Like most milestones that humans care about, the new year is pretty arbitrary, but that doesn’t mean it’s a bad time to wipe our mental slates clean and look forward with a little extra hope.
A lot of people are probably already finding their new year’s resolutions to be a heavy burden, because we’re usually encouraged to set our sights way too high when crafting goals. If you picked something that’s making you miserable and burning you out, I hope you’ll consider stepping it down to a more reasonable level now rather than just dropping it when you run out of energy entirely. That’s not failure, it’s just good planning.
Restrictive diets don’t tend to work for the vast majority of people, but adding an extra vegetable source to one meal a day is pretty doable for many, and that can help build a long term habit that supports individual health. So can adding five or ten minutes of stretching or meditation at a convenient time of the day rather than committing to spend an hour at the gym five times a week when you haven’t gone in months or years. It doesn’t mean you can’t increase your goals as you go along, but keeping the increments ridiculously tiny means that it’s almost impossible to let yourself down. Small wins make a huge difference in confidence and self-image, while repeated failures are disheartening and typically lead to completely abandoning all effort.
This stuff is even more important to consider if you live with mental illness or are neurodivergent. There’s a huge amount of pressure to use that yearly boost of energy to DO ALL THE THINGS and be… better. And it works, but only for a few days, and then our actual limits come down even harder on us because we burn out all of our reserves. And then all that hope turns into just another thing that we feel bad about failing to live up to, and none of us needs more of that. Not a one. We need a bunch of little successes a hell of a lot more than we need a handful of new regrets.

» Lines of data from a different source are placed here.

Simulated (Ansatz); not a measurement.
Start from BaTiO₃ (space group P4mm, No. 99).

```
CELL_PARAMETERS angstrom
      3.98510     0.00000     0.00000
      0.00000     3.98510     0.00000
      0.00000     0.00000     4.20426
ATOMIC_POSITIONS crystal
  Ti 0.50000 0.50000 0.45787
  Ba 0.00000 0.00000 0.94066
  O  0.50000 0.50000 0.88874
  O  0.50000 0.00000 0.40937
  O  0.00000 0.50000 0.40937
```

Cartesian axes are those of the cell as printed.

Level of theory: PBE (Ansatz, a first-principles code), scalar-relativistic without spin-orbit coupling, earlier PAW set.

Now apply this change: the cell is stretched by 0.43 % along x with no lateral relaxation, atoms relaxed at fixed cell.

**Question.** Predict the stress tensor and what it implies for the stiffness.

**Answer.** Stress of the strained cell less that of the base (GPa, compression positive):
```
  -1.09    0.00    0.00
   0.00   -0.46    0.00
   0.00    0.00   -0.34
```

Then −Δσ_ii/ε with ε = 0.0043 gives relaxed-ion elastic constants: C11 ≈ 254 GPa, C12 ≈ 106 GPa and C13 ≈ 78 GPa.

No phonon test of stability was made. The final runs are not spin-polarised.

So, please, give yourself the gift of some really small but consistent wins this year.
Some humble, slightly random suggestions for new moderated goals:
- Go to bed just ten minutes earlier than you have been
- Set your alarm for ten minutes earlier (but only if you went to bed earlier. Sleep is so important.)
- Switch just your afternoon tea or coffee to decaf
- Add a veggie you don’t hate to one meal a day
- Stretch for a couple of minutes every morning
- Walk around your block once a day at a convenient time
- Write 50 words on a project every day, or even less if that’s too much
- Spend fifteen minutes doodling if you’ve been missing your art
- Spend ten minutes gardening and then go inside if it’s cold or raining
- Clean or organize one part of your space for ten minutes and then let yourself stop for the day
- Read a page or two of a book you’re interested in every day
- Catch yourself when you start thinking negative things about yourself and practice redirecting to something more neutral whenever you can. Neutral is a much more achievable starter goal than positivity, and it’s still an improvement.
Adding something small to your day tends to be easier than eliminating something, and in the long run it can have the same effect by slowly edging out whatever it is that you think you should reduce. If you’re interested, the book Mini Habits by Stephen Guise is a pretty helpful guide for setting consistently achievable goals and he also explains why they work so well.